On May 25, 1961, in a speech to a joint session of Congress on Urgent National Needs, President John F. Kennedy called on the nation to commit itself to the goal of landing a man on the Moon and returning him safely to Earth “before this decade is out.”

The goal was achieved in July 1969 on the Apollo 11 mission when Neil Armstong and Buzz Aldrin  stepped on the lunar sufrace on July 20 and they and Command Module Pilot Mike Collins safely splashed down in the Pacific Ocean on July 24.

The Apollo 11 landing anniversary is celebrated every year, but not the call to action by JFK. Instead, what many people remember is his speech a year later at Rice University on September 12, 1962, where JFK tried to build support for the Apollo program, which was far from universally embraced by Congress or the public.  In a video clip often used in space documentaries, during the Rice speech he defended the program by saying we do these things “not because they are easy, but because they are hard.”

Perhaps because that clip is played so ofen, many mistakenly believe that is when he started the Apollo program, not a year and a half earlier.

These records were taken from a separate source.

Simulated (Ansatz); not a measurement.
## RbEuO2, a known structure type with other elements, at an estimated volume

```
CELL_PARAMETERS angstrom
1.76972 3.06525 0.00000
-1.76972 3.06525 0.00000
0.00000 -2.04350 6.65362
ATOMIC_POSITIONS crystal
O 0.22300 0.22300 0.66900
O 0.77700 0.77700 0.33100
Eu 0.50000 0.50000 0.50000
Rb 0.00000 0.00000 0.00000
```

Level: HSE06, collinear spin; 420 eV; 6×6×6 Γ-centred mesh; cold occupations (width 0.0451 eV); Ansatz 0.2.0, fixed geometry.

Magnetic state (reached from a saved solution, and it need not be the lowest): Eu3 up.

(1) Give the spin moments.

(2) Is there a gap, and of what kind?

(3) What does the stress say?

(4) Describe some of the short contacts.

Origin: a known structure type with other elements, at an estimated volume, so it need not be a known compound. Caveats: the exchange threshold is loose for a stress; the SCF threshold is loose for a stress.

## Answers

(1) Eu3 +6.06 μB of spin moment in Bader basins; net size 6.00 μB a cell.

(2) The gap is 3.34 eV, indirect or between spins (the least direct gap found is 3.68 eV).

John Logsdon has written two definitive books on JFK and the Apollo program. The first, Decision to the Go to the Moon (MIT Press), published in 1970, details events leading up to that May 25, 1961 speech to Congress.  The second, JFK and the Race to the Moon (Palgrave), completes the story of JFK’s efforts to build support for Apollo, illuminating the doubts he had, and his overall views of the space program.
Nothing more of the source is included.